Slab on ground foundations

FINNFOAM eristeiden korkea puristuThe high compressive strength and resistance to water vapor of FINNFOAM insulation products offer fault tolerance for base floor structures.slujuus ja vesihöyryvastus tuovat vikasietoisuutta alapohjarakenteeseen.

Using sturdy and waterproof FINNFOAM can significantly improve the performance of a slab-on-ground foundation and increase its resilience. The resilience of a structure is one of the most important guarantees for its functionality and durability. If the thermal insulation is installed under the slab, the structure will be significantly more resilient towards water damage, for example. With today’s increasingly thick base floor insulations, it is very important to ensure that the strength of the insulation is also increased in proportion.  If this is neglected, the compression of the insulation will increase, leading to expensive repairs, as baseboards have to be dropped down and torn waterproofing in wet rooms will require mending. More information about these issues can be found below!

Today, the standard solution for slab-on-ground foundations consists of 2 x FL-300/100 mm. Correspondingly, 3 x FL-300/100 mm is used for structures with higher energy efficiency.


The relative humidity of the ground under the base floor insulation is always 95–100%. Thus, it is important to ensure that your thermal insulation has a high enough water vapor resistance and that it cannot become waterlogged. Waterlogged insulation will no longer function as designed, and it will also leave the poured floor moist, which may lead to indoor air issues. FINNFOAM is waterproof!

With proper thermal insulation, you can also avoid overheating the subgrade in small houses, where the construction span of the building is quite small. The risk of overheating will always be higher when underfloor heating is used.  If the construction span of a building is increased, the amount of thermal insulation required will also grow. As FINNFOAM does not allow water vapor through, it provides time for the concrete slab to dry on the inside. Thus, the moisture content of the concrete slab is lower and the moisture performance of the structure is improved.
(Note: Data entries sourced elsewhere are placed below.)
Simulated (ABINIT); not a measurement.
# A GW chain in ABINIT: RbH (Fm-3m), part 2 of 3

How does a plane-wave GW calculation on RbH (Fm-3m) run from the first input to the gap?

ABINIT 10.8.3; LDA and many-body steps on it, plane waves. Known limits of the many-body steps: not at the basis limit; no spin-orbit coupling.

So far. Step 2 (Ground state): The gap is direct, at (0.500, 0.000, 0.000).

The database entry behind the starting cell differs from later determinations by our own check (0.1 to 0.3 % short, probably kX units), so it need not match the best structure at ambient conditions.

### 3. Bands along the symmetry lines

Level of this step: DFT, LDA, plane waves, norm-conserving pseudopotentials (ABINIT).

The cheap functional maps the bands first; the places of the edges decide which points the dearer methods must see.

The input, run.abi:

During a hot and humid summer, water vapor flows down toward the ground from the inside. This is why you should never place separate plastic vapor barriers between any of the slab-on-ground structures, as they reduce the moisture performance of the structure! To curb the flow of water vapor, thermal insulation should be highly resistant to water vapor, which is true for FINNFOAM. (Source: VTT and TTY).

With leak-proof coating, FINNFOAM can significantly improve the moisture performance of slab-ground foundations. Source: TTY – Virpi Leivo and Jukka Rantala


The declared thermal conductivity of thermal insulation and frost insulation materials (expressed as λDeclared) represents the optimal thermal conductivity of the product when dry. However, the design and dimensioning of base floor and frost insulation should always be carried out using the actual thermal conductivity of the products, i.e., lambda U (λU), which takes into account the detrimental impact of moisture on the thermal insulation capacity of an insulation product. To allow us to calculate λU values for insulation products used in the ground, we must know the water absorption of the product used when immersed, through diffusion, and after freeze-thaw resistance testing.

Below you will find lambda U values calculated for FINNFOAM and FF-EPS insulation products in ground-based applications, i.e., slab-on-ground foundations, vertical insulation on the inside or outside of foundations, and frost insulation. In addition, we have also listed actual lambda U values of other EPS insulation products used in similar applications for comparison.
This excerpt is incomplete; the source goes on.